Building a cloud analytics data warehouse 103: Build a Cloud-Based Data Warehouse for Analytics

25 July 2023

15 minutes reading time

Discover the benefits of building a data warehouse for analytics. Explore cloud-based solutions, partitioned and clustered tables, normalization vs. denormalization, analytics-ready data products, and the data mesh approach.

103 Series: Build a Cloud-Based Data Warehouse for Analytics

Building a data warehouse can be daunting, especially when choosing the right technologies and architectures to support your data needs. As organizations seek to harness the power of their data, understanding the purpose of a data warehouse becomes crucial in designing an effective solution. In this introductory article, we aim to demystify the process and provide answers to common questions about building and managing a data warehouse. 

Why invest in building a data warehouse?

There are plenty of good reasons to create and maintain a warehouse solution in your business. Here are our top three:

  • Data Control: Build your data warehouse for complete control over data management, ensuring integrity, security, and accessibility.
  • Scalability & Flexibility: Scale your infrastructure as data grows, accommodating increased volumes and complex queries while adapting to evolving business needs.
  • Advanced Analytics: Centralize data to perform complex queries, data mining, and machine learning, uncovering valuable insights for data-driven decision-making and business intelligence.
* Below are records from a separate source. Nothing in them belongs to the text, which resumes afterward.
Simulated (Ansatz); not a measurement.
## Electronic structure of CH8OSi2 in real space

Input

Understanding data warehouses

Data warehouses are potent systems that organize and process large amounts of business data for complex analytical queries. They are often supported by OLAP (Online Analytical Processing) systems. It’s important to distinguish them from Online Transaction Processing (OLTP) systems, which handle real-time transactions and are optimized for quick user requests and storage. In most cases, the choice for OLAP is already made for you. But since it can be confusing, let’s spend some time making things clear. In the zoo of OLAP-based data warehouses, you can find creatures such as Google BigQuery, Amazon Redshift, Azure Analysis Services, IBM Cognos, and quite a few more. These systems are all meant for analytical data. This article focuses on Online Analytical Processing (OLAP) systems, as they serve analytics and machine learning purposes better than traditional transactional databases. Here’s why:

  • Retrieval Optimization: OLAP databases are designed to efficiently retrieve large amounts of data for specific fields, thanks to their columnar storage architecture. On the other hand, OLTP systems are optimized for real-time transactions and frequent data writes.
  • Storage Capacity: OLAP systems require larger storage capacities, often in petabytes, to analyze trends and identify patterns. In contrast, OLTP systems have smaller storage requirements.
  • Data Usage: OLTP databases handle real-time transactional data, while OLAP databases focus on historical aggregated data.

It’s worth noting that this article doesn’t cover NoSQL databases, which are more suitable for unstructured data and application runtime data handling. Now that we understand the importance and benefits of data warehousing, let’s explore how cloud-based solutions have revolutionized the landscape. Cloud data warehouses, such as Google BigQuery and Amazon Redshift, have emerged as powerful tools specifically designed for handling analytics workloads. With their optimized architectures, flexible pricing models, and self-management capabilities, these cloud-based solutions offer organizations an efficient and scalable way to unlock the full potential of their data.

Building your data warehouse in the Cloud

In recent years, analytics data warehouses have made significant strides in their development. With our ability to collect data growing, historical data has become abundant. It’s no surprise that systems like Google BigQuery and Amazon Redshift have gained prominence in the analytics scene since they were purpose-built for this. Other benefits include:

  • These systems are based on architectures optimized for analytics, making them ideal for handling analytical workloads.
  • They offer a low barrier to entry, providing generous free tiers and a pay-as-you-go pricing model.
  • They are self-managed, eliminating the need for your organization to worry about the traditional IT system overhead.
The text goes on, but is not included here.